Radial and Non-Radial Solution Structures for Quasilinear Hamilton--Jacobi--Bellman Equations in Bounded Settings

TL;DR

This paper proves existence, uniqueness, and regularity of solutions for a class of quasilinear Hamilton-Jacobi-Bellman equations on bounded convex domains, connecting stochastic control with elliptic PDE analysis and demonstrating applications in various fields.

Contribution

It introduces a constructive existence proof using a weighted linear monotone iteration scheme and bridges stochastic control theory with PDE regularity analysis for sub-quadratic growth sources.

Findings

Established existence and regularity of solutions.

Developed a constructive iterative solution method.

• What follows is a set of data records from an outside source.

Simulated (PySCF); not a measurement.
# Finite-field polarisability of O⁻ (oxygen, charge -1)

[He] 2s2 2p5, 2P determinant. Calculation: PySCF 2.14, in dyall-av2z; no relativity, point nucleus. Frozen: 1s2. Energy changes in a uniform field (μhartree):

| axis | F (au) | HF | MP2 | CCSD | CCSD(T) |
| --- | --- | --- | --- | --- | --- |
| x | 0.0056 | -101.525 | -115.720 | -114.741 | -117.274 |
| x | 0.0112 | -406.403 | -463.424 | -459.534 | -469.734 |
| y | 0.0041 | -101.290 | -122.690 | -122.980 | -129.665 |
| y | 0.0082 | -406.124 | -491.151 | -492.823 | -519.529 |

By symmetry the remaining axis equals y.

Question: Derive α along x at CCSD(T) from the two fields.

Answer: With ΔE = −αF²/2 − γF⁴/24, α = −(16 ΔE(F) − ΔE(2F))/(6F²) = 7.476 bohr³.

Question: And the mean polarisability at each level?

Applied the theory to practical problems in production planning and image restoration.

Abstract

This paper establishes the existence, uniqueness, and global $C^{1,\beta}$ regularity of positive classical solutions to a class of quasilinear Hamilton--Jacobi--Bellman (HJB) equations with Dirichlet boundary conditions on bounded convex domains. The core technical contribution is a constructive existence proof based on a weighted linear monotone iteration scheme. This scheme's stability and convergence are rigorously established through the construction of adaptive sub- and super-solutions leveraging the torsion function of the domain. Additionally, we provide a complete probabilistic derivation of the quasilinear PDE from the framework of controlled It\^{o} diffusions, formally bridging the gap between stochastic optimal control theory and elliptic regularity analysis. Our results extend beyond the classical quadratic cost regime to the wider class of sub-quadratic growth source terms. Finally, we demonstrate the utility of this theoretical framework through high-precision numerical implementations in two distinct fields: stochastic production planning and nonlinear contrast enhancement in image restoration.